When you attend these courses, what you're really getting is a short cut to preparing for the exams. For example, you can easily prepare for section 2 of BMAT by looking through CGP guides and finding the relevant areas, and then revising those topics. That is, incidentally, exactly what I did when I was preparing for BMAT, because the Kaplan course wasn't helpful at all and I needed to ensure I knew all the Science they were likely to ask. If you attend the BMAT Crash Course, you get a booklet which basically has revision notes for all 3 sciences in a coherent format, in one place. Is it necessary? No. Is it helpful? Yes.
In that sense, preparation courses are useful because the pre-work, so to speak, has already been done for you. You don't need to spent time finding the resources, you just need to practice. Which brings me to my second point - preparation courses are totally pointless if you don't put the practice in yourself. With BMAT, you might pick up a few extra points in Section 2 because a course taught you some physics that you didn't know before, but with BMAT section 1 and all of UKCAT, there's no way you're going to remember everything you were taught on a one/two-day course without reinforcing it with practice.
A lot of the time, students think of these preparation courses as magic bullets that will instantly get them a decent grade. That is absolutely not the case. If you do attend a course, you need to put just as much practice time into the exams as those who didn't attend - the only benefit is that you've been taught short cuts and techniques for answering some of the questions, and have the resources you need all in one place.
What else do you get if you attend a preparation course? Well, you get taught by people who did well on the exams and they teach you the techniques they found helpful. Did they make these techniques up themselves? Probably not, they just learnt them from a book or the internet, which means you can learn those same techniques yourself without attending the course. Attending the course just makes it easier, because again, the work has already been done for you, you just need to apply it.

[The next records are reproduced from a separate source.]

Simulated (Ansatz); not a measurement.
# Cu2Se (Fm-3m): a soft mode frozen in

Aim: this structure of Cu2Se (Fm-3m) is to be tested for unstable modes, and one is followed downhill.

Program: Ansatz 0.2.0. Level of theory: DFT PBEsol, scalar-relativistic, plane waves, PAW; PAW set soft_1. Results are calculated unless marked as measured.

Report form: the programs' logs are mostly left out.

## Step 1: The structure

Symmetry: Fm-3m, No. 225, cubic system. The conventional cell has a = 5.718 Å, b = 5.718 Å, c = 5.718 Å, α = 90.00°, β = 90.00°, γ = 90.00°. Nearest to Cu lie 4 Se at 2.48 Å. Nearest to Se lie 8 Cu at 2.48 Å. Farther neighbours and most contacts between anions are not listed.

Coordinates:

At the end of the day, you need to decide if you feel spending money on a preparation course is worth it. I attended Kaplan's BMAT course, which cost £330 and got absolutely nothing out of it (except the 5 papers, which admittedly, were quite useful). I've heard though, that their UKCAT course is much better and actually does help (though it still costs £330, which is an obscene amount of money). The BMAT and UKCAT Crash Courses were created because there was no "lower end" of the price bracket - The £109 that we charge for our courses is still a lot of money, but it's far, far cheaper than the others out there, and judging by the feedback we had from our students last year, our courses are just as good (if not better) than the more expensive ones.
This has been longer than I thought it would, but just to sum up: preparation courses are not necessary, but they are helpful. It's up to you to decide whether that £109 (or £330) is worth it for the materials and the teaching that you get.